No more excuses: The EIB needs a responsible policy against tax abuses

DISCLAIMER: All opinions in this column reflect the views of the author(s), not of EURACTIV.COM Ltd.

European Investment Bank (EIB) President Werner Hoyer, attends a news conference in Brussels, Belgium, 18 January 2018, to present the EIB's results for 2017. [EPA-EFE/OLIVIER HOSLET]

The European Investment Bank is a public institution and supports projects in the name of EU policies. It is therefore high time for the EU bank to ask for more than what commercial banks do for the sake of justice and broader public interest, write Xavier Sol and Antonio Tricarico.

Xavier Sol is the director of Counter Balance. Antonio Tricarico works for  ReCommon, formerly the Campaign to Reform the World Bank (CRBM).

Precisely two years ago, the Panama Papers scandal burst, leaking financial information on more than 214,000 offshore entities and bringing the whole world to face the magnitude of the phenomenon of tax evasion and avoidance.

The unprecedented exposure of such blatantly unfair practices played a key role in reinforcing the political momentum for tax justice in Europe and prompted the development of a set of initiatives at EU level to promote fairer taxation.

But these positive advancements do not apply to all the EU fields of operation yet. Paradoxically, the very financial arm of the EU – the European Investment Bank – is still lagging behind on fair taxation, right when it should play a leading role on what has become a top political priority.

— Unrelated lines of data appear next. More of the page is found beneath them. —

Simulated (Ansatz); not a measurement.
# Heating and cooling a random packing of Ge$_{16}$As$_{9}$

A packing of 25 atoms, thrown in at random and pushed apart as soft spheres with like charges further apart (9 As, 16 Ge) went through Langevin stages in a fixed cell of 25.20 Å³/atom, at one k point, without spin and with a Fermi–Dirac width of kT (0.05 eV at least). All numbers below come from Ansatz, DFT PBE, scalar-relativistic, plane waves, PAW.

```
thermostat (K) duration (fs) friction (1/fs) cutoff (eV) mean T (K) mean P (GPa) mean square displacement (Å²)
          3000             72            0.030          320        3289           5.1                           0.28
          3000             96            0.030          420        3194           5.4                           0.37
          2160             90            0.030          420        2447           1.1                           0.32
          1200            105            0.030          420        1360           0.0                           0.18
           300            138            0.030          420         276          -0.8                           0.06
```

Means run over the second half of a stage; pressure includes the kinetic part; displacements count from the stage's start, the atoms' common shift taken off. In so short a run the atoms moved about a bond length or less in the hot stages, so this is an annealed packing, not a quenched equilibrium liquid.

The European Commission already gave the bank a sign in this direction when after last December’s adoption of the first – and controversial – EU blacklist, it demanded a few weeks ago that the EIB – the “EU Bank”, fully public and controlled by the EU member states together with the European Commission – take these latest developments into account.

Being the largest multilateral lender globally, with EUR 78 billion invested in 2017, the EIB can just not afford to treat tax justice as a side issue. Since the financial crisis, the bank has played a pivotal role in economic recovery efforts at European level, for instance in implementing the Investment Plan for Europe, and yet it has financed – and still does –projects via tax havens.

In 2016 a report looking at EIB-financed investment funds concluded that between 2011 and 2015 the EIB supported private equity funds incorporated in tax havens and problematic jurisdictions like Mauritius or the Caiman Islands.

Since then, the European Commission and Parliament have repeatedly called on the EIB to strengthen its tax policy. The Commission openly regretted that it had to block EIB projects “because they involved unjustifiably complex tax arrangements through harmful or no tax regimes in third countries”.

Commissioner Moscovici also wrote to the EIB President Werner Hoyer, saying that the Commission identified problematic operations led by the EIB involving ”issue of structures that make use of aggressive tax planning or other practices not complying with tax good governance criteria”, further referring to investments via funds based in the Channel Islands.

While the EIB did take a step forward and adopted an “interim approach” to its taxation policy in 2017, the bank is now at a decisive crossroads, as it will soon have to review this policy to set in stone the recent improvements.

But not only. In order to close the existing loopholes in its standards, it will need to go even further, pro-actively developing a broader responsible taxation policy.

Among the most urgent steps in this direction, demanding public Country by Country Reporting to its clients should be for example an imperative requirement for the bank, as underlined in a new report challenging the EIB’s ability to “show the way” in the fight against tax evasion and tax avoidance.

The study explains that the implementation of such requirement would mean that to be eligible for EIB’s support, all clients incorporated in different jurisdictions should disclose information about their sales, assets, the number of employees, profits and tax payments in each country of operation.

This measure would ensure that the bank only invests in financially sustainable projects with little risk of contributing to the tax avoidance strategies sometimes implemented by large firms benefitting from EIB’s support and thus rules out any project that doesn’t meet these standards.

In the past the EIB has often resisted taking similar bold stances, using the justification that the responsibility to set such trends would rather lie with a legislative body.

However the bank puts it this time, there are no more excuses: the EIB should require a policy framework that allows it to take a proactive and responsible approach to tackle abuses wherever they may appear.

We can’t forget that the EIB is a public institution and supports projects in the name of EU policies, such as cohesion or development. It is thus high time for the EU bank to ask for more than what commercial banks do — they are required to publish their own public Country By Country Reports, by the way — for the sake of justice and broader public interest.